Thursday, December 09, 2004

Heated rhetoric for a cold day

Dr. Harlan Watson, chief US negotiator on global warming,
has told a UN conference on global warming that [the US] has no intention of re-joining international efforts to cut greenhouse gas emissions,
BBC reported on Tuesday, adding that Watson insisted that the Kyoto Protocol was a "political document" based on "bad science."

The conference, being held in Buenos Aires, had begin with an opening offered to the US when the head of the Climate Change Convention suggested that after 2012, countries might be able to pursue different means to the same end.
But if it was an olive branch, the US has brushed it aside.

Dr Watson, who is leading the American delegation here, told a news conference that this was not the moment for the US to reassess its policies.

He said US President George W Bush had a 10-year programme to reduce the carbon intensity of the US economy by 18% by 2012.

The government was totally committed to carrying out the programme and wanted to wait to see the results, he added.
That is, the US is committed to not examining global warming for at least the next eight years. Funny how he can declare that, since the administration can only be in office for another four, but we know such details do not matter to the Shrub team.

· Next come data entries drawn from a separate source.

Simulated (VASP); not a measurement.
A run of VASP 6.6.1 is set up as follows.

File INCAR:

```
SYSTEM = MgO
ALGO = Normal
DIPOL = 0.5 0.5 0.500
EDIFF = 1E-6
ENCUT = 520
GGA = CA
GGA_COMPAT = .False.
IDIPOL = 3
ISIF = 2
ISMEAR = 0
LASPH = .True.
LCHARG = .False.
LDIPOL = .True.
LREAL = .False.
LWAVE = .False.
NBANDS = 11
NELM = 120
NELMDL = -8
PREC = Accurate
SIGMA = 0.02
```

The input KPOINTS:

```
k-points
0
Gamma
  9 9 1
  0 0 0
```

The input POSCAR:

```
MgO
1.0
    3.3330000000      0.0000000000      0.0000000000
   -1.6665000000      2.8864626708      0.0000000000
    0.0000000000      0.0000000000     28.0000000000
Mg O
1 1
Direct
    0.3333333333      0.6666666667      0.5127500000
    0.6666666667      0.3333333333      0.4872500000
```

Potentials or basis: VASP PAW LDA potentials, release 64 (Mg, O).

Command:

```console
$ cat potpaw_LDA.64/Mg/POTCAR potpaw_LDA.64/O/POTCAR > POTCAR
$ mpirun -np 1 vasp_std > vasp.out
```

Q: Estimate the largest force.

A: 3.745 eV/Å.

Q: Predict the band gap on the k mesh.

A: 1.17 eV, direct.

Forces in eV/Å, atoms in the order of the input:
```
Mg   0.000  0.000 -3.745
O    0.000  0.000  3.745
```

They're not the only ones, of course: Most of the media was uninterested in the details of who Watson is or how he came by his position.

His State Department biography says he
previously served for more than 16 years on the U.S. House of Representatives’ Committee on Science, including over 6 years as Staff Director of the Committee’s Subcommittee on Energy and the Subcommittee on Energy and Environment. ...

Dr. Watson earned a B.A. in physics from Western Illinois University, a Ph.D. in solid state physics from Iowa State University, and an M.A. in Economics from Georgetown University.
That is, he was a Republican Congressional staffer whose previous involvement was in matters relating to energy, not the environment, and who does not have professional credentials in the environment, meteorology, oceanography, or climatology; even his physics background is in solid state physics, not the fluid dynamics relevant to weather and climate. So how did he, in 2001, get picked to be chief negotiator on global climate change?

Could it perhaps have something to do with the fact that shortly after the Shrub gang came into office, a lobbyist for Exxon-Mobil specifically recommended he be made "available to work with the team" dealing with climate negotiations?

That would hardly be surprising: After all, in the same memo Exxon-Mobil's errand boy also urged the Bushites to see to it that the highly-qualified, highly-respected Robert Watson (no relation) was forced out as head of the Intergovernmental Panel on Climate Change (IPCC) and "to assure that none of the Clinton-Gore proponents are involved in any decisional activities." (Underlining in original.) What's more, in 2003, Greenpeace uncovered a memo from the Competitive Enterprise Institute which leaves no doubt that the White House sought the help of the group, which is heavily funded by Exxon-Mobil, in dealing with an EPA report on the effects of climate change - and clearly implies that the White House itself suggested to CEI that it sue the administration over the matter.

With that kind of record, it's doubly distressing that another detail that was of little if any interest to the media was the utterly deceitful nature of the White House's "program." Almost none of coverage made any attempt to describe what a plan of reducing "carbon intensity" means.

In fact, what it means is measuring greenhouse emissions as compared to GDP. As Watson himself put it at an earlier UN conference on global climate change in New Delhi in October, 2002,
[t]his policy calculates that when the annual decline in greenhouse gas intensity equals the economic growth rate, emissions will stop, and when the annual decline in intensity exceeds economic growth rate, emissions will reverse.

Watson said that under the "business-as-usual" scenario, greenhouse gases would decline by 14 percent over the next 14 years. Bush's goal is a four percent improvement on this, he added.

"The President's goal is to lower the United States ratio of emission from an estimated 183 metric tonnes per million dollars of Gross Domestic Product (GDP) in 2002, to 151 metric tonnes per million dollars of GDP in 2012," Watson said.
Get it? As long as GDP increases faster than the output of greenhouse gases, you get to say that you are cutting emissions even as they continue to grow. It's like saying that if one year I make $30,000 and have $5,000 in debts and the next year I make $33,000 (an increase of 10%) and my debts are $5,250 (an increase of 5%), I owe less money than I did before. Unfortunately, nature doesn't count it that way. Just like my debtors are concerned with how many dollars I owe them, not with what portion of my income it represents, so, too, nature is only concerned with how much CO2 and other greenhouse gases are being produced, not with the size of the economy that produced them.

Unfortunately, there is one way in which the Bushites are right, although they're not right in the way they intend: When they say Kyoto is not based on "sound science," they're right: Sound science would demand that we do much more than Kyoto required, far more.

Footnote: Recommended reading: Boiling Point, the new book by Ross Gelbspan, author of the earlier The Heat is On.